Robert Alt, president of The Buckeye Institute and a well-regarded constitutional lawyer, filed a friend-of-the-court brief with the Supreme Court in September supporting teacher Rebecca Friedrichs. Robert challenged the factual basis of a key union claim: that public-sector union membership will collapse if workers have the right to stop paying “agency fees” and not be represented.

Today, in a two-part article on National Review’s legal blog, Bench Memos, Robert explains that—contrary to what unions and even some conservatives might assume—worker choice isn’t a death knell for public-sector unions. Instead, when forced to compete for workers’ affection (and money!), unions become more responsive to the needs of their members.

As a lawyer, Robert prefers actual evidence to assumptions. Currently, each state decides whether its public employees—like school teachers and state troopers—must pay for union representation. (Ohio requires it.) Fifty flavors of labor law offers a lot of variety and provides a classic example of the “laboratory of democracy” in action.

Robert examines the data from Michigan, Indiana, Wisconsin, and Oklahoma that show what really happens to unions when government employees have the freedom to withdraw from union representation. These four states have recently changed their labor laws from forced representation to worker choice—and all four of them have demonstrated that, for good or ill, public-sector unions don’t go into a death-spiral when government employees are no longer forced to pay agency fees. The doom-and-gloom prophecies for public-sector unions are an unfounded myth, Robert concludes.

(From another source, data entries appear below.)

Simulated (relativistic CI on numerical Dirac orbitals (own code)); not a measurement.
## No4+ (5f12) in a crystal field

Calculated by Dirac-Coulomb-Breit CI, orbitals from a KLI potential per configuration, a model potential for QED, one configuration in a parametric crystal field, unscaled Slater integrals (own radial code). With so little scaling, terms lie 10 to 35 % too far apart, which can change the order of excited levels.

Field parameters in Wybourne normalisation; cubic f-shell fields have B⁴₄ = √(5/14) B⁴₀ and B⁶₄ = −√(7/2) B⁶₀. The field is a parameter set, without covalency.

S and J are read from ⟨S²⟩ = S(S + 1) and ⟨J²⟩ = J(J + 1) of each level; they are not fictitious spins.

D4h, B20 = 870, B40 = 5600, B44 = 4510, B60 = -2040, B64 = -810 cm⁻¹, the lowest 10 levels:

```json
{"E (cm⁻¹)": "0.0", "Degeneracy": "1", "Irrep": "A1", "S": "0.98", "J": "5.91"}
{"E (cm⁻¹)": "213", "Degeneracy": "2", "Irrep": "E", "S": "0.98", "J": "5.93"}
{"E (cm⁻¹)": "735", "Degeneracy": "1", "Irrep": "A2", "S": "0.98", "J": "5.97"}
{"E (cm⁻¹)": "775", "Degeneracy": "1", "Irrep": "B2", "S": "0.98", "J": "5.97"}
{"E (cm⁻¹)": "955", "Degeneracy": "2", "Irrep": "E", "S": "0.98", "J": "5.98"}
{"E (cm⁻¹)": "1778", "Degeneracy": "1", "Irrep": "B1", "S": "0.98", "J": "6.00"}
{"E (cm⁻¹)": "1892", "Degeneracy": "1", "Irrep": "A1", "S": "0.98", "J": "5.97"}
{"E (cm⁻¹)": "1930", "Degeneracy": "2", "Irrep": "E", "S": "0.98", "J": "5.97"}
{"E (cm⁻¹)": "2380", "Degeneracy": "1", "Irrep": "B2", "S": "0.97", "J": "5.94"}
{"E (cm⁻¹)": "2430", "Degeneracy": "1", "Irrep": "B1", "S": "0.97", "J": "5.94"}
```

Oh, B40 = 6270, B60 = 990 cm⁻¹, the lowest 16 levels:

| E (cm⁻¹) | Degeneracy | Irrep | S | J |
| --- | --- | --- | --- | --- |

Teacher Rebecca Friedrichs

What, then, is the purpose of the lawsuit? Robert notes that a ruling in favor of Rebecca Friedrichs would provide relief for the minority of workers who disagree with their unions but are forced to pay the union or be fired. “For these employees, admittedly a minority, [a win for Friedrichs] would not put an end to their unions, but it would put an end to the violation of their First Amendment rights.”